A numerical lift force analysis on the inertial migration of a deformable droplet in steady and oscillatory microchannel flows at different Capillary numbers and oscillation frequencies

TL;DR

This paper investigates the lift forces on deformable droplets in microchannels, analyzing how Capillary numbers and oscillation frequencies influence their dynamics, and proposes models to predict these forces in steady and oscillatory flows.

Contribution

It extends lift force analysis to deformable droplets and introduces a predictive expression for lift forces considering oscillatory flow effects.

Findings

Lift forces depend on Capillary number and oscillation frequency.

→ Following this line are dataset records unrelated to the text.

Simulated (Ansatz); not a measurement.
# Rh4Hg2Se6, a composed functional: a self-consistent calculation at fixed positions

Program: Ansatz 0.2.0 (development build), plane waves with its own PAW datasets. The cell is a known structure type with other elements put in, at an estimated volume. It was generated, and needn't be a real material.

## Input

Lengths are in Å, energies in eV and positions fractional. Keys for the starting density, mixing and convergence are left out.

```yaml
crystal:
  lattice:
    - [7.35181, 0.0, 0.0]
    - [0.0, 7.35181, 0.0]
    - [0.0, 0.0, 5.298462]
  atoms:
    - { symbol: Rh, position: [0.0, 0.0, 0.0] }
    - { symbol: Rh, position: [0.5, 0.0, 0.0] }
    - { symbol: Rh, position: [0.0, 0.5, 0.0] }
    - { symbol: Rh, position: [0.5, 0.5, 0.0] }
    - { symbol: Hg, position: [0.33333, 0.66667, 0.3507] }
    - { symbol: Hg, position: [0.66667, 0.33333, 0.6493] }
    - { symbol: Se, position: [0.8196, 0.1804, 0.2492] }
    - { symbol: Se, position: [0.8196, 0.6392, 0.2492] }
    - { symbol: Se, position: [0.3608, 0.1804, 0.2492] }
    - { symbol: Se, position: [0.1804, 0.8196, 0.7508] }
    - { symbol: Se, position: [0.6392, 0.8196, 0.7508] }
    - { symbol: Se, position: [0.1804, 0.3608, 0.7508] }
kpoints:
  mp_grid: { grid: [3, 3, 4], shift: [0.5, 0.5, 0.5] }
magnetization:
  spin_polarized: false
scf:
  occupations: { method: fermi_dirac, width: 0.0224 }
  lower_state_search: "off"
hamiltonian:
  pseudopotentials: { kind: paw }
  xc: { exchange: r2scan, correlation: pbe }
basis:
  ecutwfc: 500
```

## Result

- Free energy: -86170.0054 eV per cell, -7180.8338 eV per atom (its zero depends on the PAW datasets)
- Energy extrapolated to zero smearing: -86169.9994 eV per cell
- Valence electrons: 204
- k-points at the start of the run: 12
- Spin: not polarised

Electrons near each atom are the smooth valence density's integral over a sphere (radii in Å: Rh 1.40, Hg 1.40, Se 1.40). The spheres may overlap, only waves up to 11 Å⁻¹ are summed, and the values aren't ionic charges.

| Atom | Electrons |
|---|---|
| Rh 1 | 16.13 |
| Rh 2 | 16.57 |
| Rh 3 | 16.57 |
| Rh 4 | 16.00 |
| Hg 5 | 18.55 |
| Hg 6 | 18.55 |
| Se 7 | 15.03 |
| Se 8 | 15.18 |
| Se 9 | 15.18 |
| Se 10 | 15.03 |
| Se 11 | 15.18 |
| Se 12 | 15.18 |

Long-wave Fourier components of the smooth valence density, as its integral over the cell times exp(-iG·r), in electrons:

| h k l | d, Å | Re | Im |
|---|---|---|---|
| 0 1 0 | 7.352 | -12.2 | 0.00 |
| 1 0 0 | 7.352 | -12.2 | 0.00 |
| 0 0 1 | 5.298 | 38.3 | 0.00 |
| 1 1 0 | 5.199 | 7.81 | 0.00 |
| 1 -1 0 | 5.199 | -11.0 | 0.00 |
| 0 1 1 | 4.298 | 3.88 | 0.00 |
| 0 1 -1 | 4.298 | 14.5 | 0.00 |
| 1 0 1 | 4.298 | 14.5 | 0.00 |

Oscillatory flows create new equilibrium positions for droplets.

A model accurately predicts lift forces in various flow conditions.

Abstract

Inertial migration of deformable particles has become appealing in recent years due to its numerous applications in microfluidics and biomedicine. The physics underlying the motion of such particles is contingent upon the presence of lift forces in microchannels. This importance initiated several works to analyze and quantify such forces acting on particles. However, since most of such attempts have focused on solid and non-deformable particles, we extend the lift force analysis for the case of deformable droplets and study the effects of Capillary numbers on their dynamics in this paper. Furthermore, utilizing oscillatory flows as an alternative for steady currents within the microchannels has been proved to be beneficial by introducing new equilibrium positions for the particles. Therefore, the present analysis includes the oscillatory regimes and identifies the effects of oscillation frequencies on lift forces as well. We then propose an expression that mimics the lift force behavior in oscillatory flows accurately. Finally, we introduce a procedure to derive and predict a simple expression for the steady and averaged oscillatory lift for any given combination of Capillary number and oscillation frequency within a continuous range.